My point is, a layman may not know that, a judge may not care.


>a judge may not care

Why? This seems like clear and compelling evidence that the site was not designed to actually phish.


Was the site not designed to actually phish?

- The site contains Equifax's heading, uses their branding, and is highly similar to the actual website

- The site is hosted on a domain that is very similar to the actual website and uses Equifax's name

- The site instructs users to enter PII on it under the guise of being Equifax.

It could be argued that the creator of the site created this to determine whether people were being phished by it before activating the actual collection of data.

Additionally, in Chrome, when I fill out the form and get the alert box, when I dismiss the alert box, two requests are made to the domain:

https://securityequifax2017.com/eligibility/images/favicon-3... https://securityequifax2017.com/eligibility/images/favicon-1...

If an onSubmit handler is attached to the form submit that sets a cookie with this information before showing the alert, then the phished details are transmitted to securityequifax2017.com.

Lawyers will C&D this extremely hard, a very reasonable case can be made that this is impersonation, and a phishing site with malicious intent.

NB: I DO NOT BELIEVE THAT THIS IS THE CREATOR'S INTENT. So do not jump at me thinking that I do believe that. I'm just saying that it could be very reasonably and successfully argued, and that nuance and intent could do very little to spurn allegations of impersonation or actual phishing.


Except that the data isn't actually submitted. Look at the dev console network tab. Those are favicon images. smh


Your cookies are submitted with requests for anything from a site, favicon images included. Setting a cookie in JS that contains events performed on a webpage is a trivial exercise and you shouldn't assume that that doesn't happen in a case such as this.

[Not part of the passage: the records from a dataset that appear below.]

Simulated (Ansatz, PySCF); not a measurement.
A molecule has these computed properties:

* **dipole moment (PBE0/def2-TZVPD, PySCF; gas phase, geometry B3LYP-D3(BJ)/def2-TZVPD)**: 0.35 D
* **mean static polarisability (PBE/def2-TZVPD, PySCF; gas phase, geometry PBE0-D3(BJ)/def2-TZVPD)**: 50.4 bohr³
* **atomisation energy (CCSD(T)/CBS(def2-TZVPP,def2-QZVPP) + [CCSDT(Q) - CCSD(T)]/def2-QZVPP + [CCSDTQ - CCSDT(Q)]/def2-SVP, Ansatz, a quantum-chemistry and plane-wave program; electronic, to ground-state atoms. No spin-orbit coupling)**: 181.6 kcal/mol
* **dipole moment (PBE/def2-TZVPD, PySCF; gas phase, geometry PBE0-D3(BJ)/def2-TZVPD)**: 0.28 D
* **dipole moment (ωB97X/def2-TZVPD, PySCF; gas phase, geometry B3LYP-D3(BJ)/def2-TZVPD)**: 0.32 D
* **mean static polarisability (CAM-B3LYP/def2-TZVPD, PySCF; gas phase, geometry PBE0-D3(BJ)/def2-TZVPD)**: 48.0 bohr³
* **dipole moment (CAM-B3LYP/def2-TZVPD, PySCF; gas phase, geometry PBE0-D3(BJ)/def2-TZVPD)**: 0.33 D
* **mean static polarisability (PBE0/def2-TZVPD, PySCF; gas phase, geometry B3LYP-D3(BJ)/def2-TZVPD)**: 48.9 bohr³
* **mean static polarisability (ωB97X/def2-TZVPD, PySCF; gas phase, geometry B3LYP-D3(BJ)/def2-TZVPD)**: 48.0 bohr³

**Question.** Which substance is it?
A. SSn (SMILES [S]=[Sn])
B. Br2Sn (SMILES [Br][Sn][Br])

What if it only sends HTML that sends data back under certain conditions? E.g. 1 in 1000 requests, at random. A security researcher is unlikely to hit the "bad" version but he can still phish 0.1% of victims.


Then, under U.S. law, this would need to be positively proven in court.

"What if"s don't produce convictions.


But you said "anyone" in a programmer-friendly thread.


Fair enough, I will be trampled by pedantry then!


A judge may not care about anything then. They may not care about a big disclaimer either.